Problematic behavior of pass --convert-affine-to-loopschedule

Hi everyone! I’m testing the loopschedule dialect and I found this problem. So firstly I create this function with affine ops.

func.func @elementwise_add(%a: memref<4xi8>, %b: memref<4xi8>, %c: memref<4xi8>) {
  affine.for %i = 0 to 4 {
    %a_elem = affine.load %a[%i] : memref<4xi8>
    %b_elem = affine.load %b[%i] : memref<4xi8>
    %sum = arith.addi %a_elem, %b_elem : i8
    affine.store %sum, %c[%i] : memref<4xi8>
  }
  return
}

After I run the pass I got this:

func.func @elementwise_add(%arg0: memref<4xi8>, %arg1: memref<4xi8>, %arg2: memref<4xi8>) {
  %c0 = arith.constant 0 : index
  %c4 = arith.constant 4 : index
  %c1 = arith.constant 1 : index
  loopschedule.pipeline II =  1 trip_count =  4 iter_args(%arg3 = %c0) : (index) -> () {
    %0 = arith.cmpi ult, %arg3, %c4 : index
    loopschedule.register %0 : i1
  } do {
    %0:3 = loopschedule.pipeline.stage start = 0 {
      %2 = memref.load %arg0[%arg3] : memref<4xi8>
      %3 = memref.load %arg1[%arg3] : memref<4xi8>
      %4 = arith.addi %arg3, %c1 : index
      loopschedule.register %2, %3, %4 : i8, i8, index
    } : i8, i8, index
    %1 = loopschedule.pipeline.stage start = 1 {
      %2 = arith.addi %0#0, %0#1 : i8
      memref.store %2, %arg2[%arg3] : memref<4xi8>
      loopschedule.register %2 : i8
    } : i8
    loopschedule.terminator iter_args(%0#2), results() : (index) -> ()
  }
  return
}

, but I think this is actually incorrect. You can see here in the last stage, the memref.store is trying to use the value of addition result. And later with pass --lower-loopschedule-to-calyx it will fail because of this. If I manually rewrite the generated code to this:

func.func @elementwise_add(%arg0: memref<4xi8>, %arg1: memref<4xi8>, %arg2: memref<4xi8>) {
  %c0 = arith.constant 0 : index
  %c4 = arith.constant 4 : index
  %c1 = arith.constant 1 : index
  loopschedule.pipeline II =  1 trip_count =  4 iter_args(%arg3 = %c0) : (index) -> () {
    %0 = arith.cmpi ult, %arg3, %c4 : index
    loopschedule.register %0 : i1
  } do {
    %0:3 = loopschedule.pipeline.stage start = 0 {
      %2 = memref.load %arg0[%arg3] : memref<4xi8>
      %3 = memref.load %arg1[%arg3] : memref<4xi8>
      %4 = arith.addi %arg3, %c1 : index
      loopschedule.register %2, %3, %4 : i8, i8, index
    } : i8, i8, index
    %1 = loopschedule.pipeline.stage start = 1 {
      %2 = arith.addi %0#0, %0#1 : i8
      // memref.store %2, %arg2[%arg3] : memref<4xi8>
      loopschedule.register %2 : i8
    } : i8
    loopschedule.pipeline.stage start = 2 {
      memref.store %1, %arg2[%arg3] : memref<4xi8>
      loopschedule.register
    }
    loopschedule.terminator iter_args(%0#2), results() : (index) -> ()
  }
  return
}

, the pass lowering to calyx would work. I think you look at this problem.
Besides, I still have the problem of the following:

  1. The pass -lower-calyx-to-fsm won’t work because there is ParOp.
  2. The pass -lower-calyx-to-hw won’t work because there is GroupOp and the calyx pass -calyx-remove-groups won’t work either.
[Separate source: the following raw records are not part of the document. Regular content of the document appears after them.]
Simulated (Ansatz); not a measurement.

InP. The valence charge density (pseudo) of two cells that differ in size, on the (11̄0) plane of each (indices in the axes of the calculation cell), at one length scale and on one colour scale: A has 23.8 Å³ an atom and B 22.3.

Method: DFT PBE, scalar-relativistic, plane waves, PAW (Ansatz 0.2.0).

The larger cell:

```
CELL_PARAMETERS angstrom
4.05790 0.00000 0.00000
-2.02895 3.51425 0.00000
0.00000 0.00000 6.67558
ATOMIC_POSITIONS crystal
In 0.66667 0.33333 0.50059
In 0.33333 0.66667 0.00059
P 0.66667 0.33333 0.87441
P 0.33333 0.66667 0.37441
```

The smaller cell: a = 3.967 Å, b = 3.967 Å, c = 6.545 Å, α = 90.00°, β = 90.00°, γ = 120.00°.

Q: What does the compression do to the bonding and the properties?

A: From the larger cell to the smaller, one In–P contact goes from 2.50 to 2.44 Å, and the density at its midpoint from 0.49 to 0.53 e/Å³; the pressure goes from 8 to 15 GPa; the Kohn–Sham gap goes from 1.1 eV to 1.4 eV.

I think the lowering is intended, AddOp is considered combinational by the AffineToLoopschedule pass currently. But I can reproduce the error in -lower-loopschedule-to-calyx. @andrewb1999 @matth2k is this lowering expected, and if so, is some assumption in LoopScheduleToCalyx broken?

There are still some known issues in order to support this end to end. For example, support for ParOp is an open issue that no one has worked on: [CalyxToFSM] Add `par` FSM lowering · Issue #4606 · llvm/circt · GitHub.

Thanks for the reply. If we let the AddOp and the StoreOp in the same stage, I think it cannot be done in one clock cycle, so maybe it violates the II=1 assumption?

As for this, well, I think so, because last year I had the same problem lol. Btw the link in this issue is 404 now.

Another question: can I create the same thing in pipeline dialect, so that I could get rid of any of these issues?

If the AddOp lowers to a combinational circuit, I don’t see why the result of addition couldn’t be stored every cycle. That seems to be the intent of the current scheduling, but I will let the others speak up for what is intended here.

That is certainly an option, if you want to avoid the Calyx path completely. But there is currently no transformation from the higher level dialects like Affine to the Pipeline dialect, so you would have to handle the scheduling and implement that yourself.

Makes sense, I’ll definitely try that.

Thanks for looking into this @HahaLan97! The way we’ve been using the LoopSchedule path right is we generate native Calyx out of the program and compile it using the Calyx compiler.

If you’re interested in trying that out, please take a look at the CIRCT documentation for native Calyx.

Mike is right that we need to support par (and in fact, the newly added static par) operation in Calyx to make the flow work purely using CIRCT but that requires more engineering hours than we have access to. If you’re interested in fleshing some of this out, I’d be happy to help discuss the implementation details.

I’ll try out the pipeline dialect first. Anddefinitely yeah, I would love to help but I need to get more fimiliar with calyx first :wink: I only have some experience last year playing around with it.

Sounds good! FWIW, we’re working on a new HLS tool that uses those abstractions (calyx, pipeline, loopschedule) so we’re planning to support them long term as well.

It would be great!

@HahaLan97 quick update on this: I’ve added a new --calyx-native pass to circt-opt that calls out to the native Calyx compiler automatically and lowers things like ParOps for you. The calyx native compiler can be installed with just one command: cargo install calyx and the --calyx-native pass will start working.

I’m going to attempt to compile your example program through the pipeline and report back!

I’ve verified that once this PR is merged, the following command can lower the corrected loopschedule code all the way to Verilog:

./build/bin/circt-opt --lower-loopschedule-to-calyx --calyx-native --lower-calyx-to-hw --lower-hw-to-sv --lower-seq-to-sv --export-verilog vec-add.mlir

It does require you to use the native compiler but that only needs a simple cargo install calyx command and you’re good to go after that.

1 Like

Hi! Thanks for all the efforts, I’ve been working on my own project these days. I’ll definitely look at this later!